About a week ago, through quarantine boredom, I was mindlessly perusing the internet. You know, as you do.
I had been playing the Sims 4, scrolling mindlessly through social media, and then somehow ended up on Storybird.com.
I first joined Storybird in middle school for a class assignment, but quickly fell in love with the site and have been writing on it ever since. Being the busy adult I am, I don’t write too much on the site anymore, but I do pop on every now and again to converse with the community.
This particular evening, I had been searching through my old writing for a poem to submit to a literary journal. I had a particular one in mind that I had a vague memory of writing and knew it would be a good fit.
But that evening, I found so much more than what I had been looking for.
I have hundreds of poems and stories on the site, most of which I hadn’t revisited since I published them in high school. I slowly began searching through my writing and ended up getting distracted by my other work.
As I reread my old poetry, I found myself transported back in time.
Suddenly, I was a sophomore in high school again, sitting at home in front of my cluttered desk, attempting to put my heartbroken feelings on paper.
Suddenly, I was 17 again, frustrated by the lack of communication in her household and seeking a way out.
And then I was a freshman in college, doing my best to put words to the fluttering feeling in my chest, from that boy from my communication class who smiled at me.
I think that writing acts as a time capsule, holding onto feelings and moments until we are ready for them once again.
Reading through my old work felt like reconnecting with a good friend, one I had almost forgotten about. I was reminded of how much I used to write, read, draw, and photograph. I was reminded of how close the muse and I used to be.
But, once I started college, I drifted from the girl I used to be. I became busy. Too preoccupied with boys and grades to remember what creativity was. I went from writing nearly daily to writing once a month. Once a semester. Once a year.
And I realized — I had been letting myself down.
My fourteen-year-old self would be saddened to see who I had become and where I had placed my priorities. I had been given the gift of creativity, yet what had I done with it?
Even being the writer that I am, I find it difficult to put words to exactly how I felt that night. It was almost as if I had been sleeping, and at that moment had finally awakened. It was almost as if the little girl who had been chasing me for so many years had finally caught up.
It was as if I finally remembered who I used to be and who I wanted to become.
There are many things we enjoy as children that we “grow out of” as we age. We lose interest in playing outside. We stop reading. We don’t doodle anymore. We laugh at how ridiculous our stories used to be and stop telling them.
Yet, when we leave those things behind us, I believe that sometimes we are leaving behind parts of ourselves.

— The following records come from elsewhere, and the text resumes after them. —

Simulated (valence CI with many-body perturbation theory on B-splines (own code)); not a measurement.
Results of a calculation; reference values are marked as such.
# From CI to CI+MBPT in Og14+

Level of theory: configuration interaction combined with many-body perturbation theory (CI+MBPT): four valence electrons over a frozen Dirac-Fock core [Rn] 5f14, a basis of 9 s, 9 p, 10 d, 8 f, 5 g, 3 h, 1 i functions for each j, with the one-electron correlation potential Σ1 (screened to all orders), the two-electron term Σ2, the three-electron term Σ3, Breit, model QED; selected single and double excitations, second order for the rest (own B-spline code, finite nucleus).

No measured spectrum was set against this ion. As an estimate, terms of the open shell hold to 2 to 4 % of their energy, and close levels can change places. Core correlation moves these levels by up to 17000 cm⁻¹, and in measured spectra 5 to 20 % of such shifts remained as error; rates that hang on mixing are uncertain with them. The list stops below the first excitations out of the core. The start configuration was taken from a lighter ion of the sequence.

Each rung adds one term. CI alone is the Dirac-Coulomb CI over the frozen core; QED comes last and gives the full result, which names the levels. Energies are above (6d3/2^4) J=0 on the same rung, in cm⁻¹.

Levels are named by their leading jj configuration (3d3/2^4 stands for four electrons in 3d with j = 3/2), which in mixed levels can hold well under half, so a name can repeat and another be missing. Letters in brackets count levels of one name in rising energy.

No, you cannot keep every hobby or passion you’ve ever had. Yes, you can grow out of things as your interests change.
But how many things have we simply walked away from? How many times have we deemed them a lower priority, moved them to the bottom of our list or off our list completely?
As I’ve aged, though I have grown in so many wonderful ways, I often feel like I’m losing parts of me. I feel as if my personality is muted. Sometimes I forget who Kim is.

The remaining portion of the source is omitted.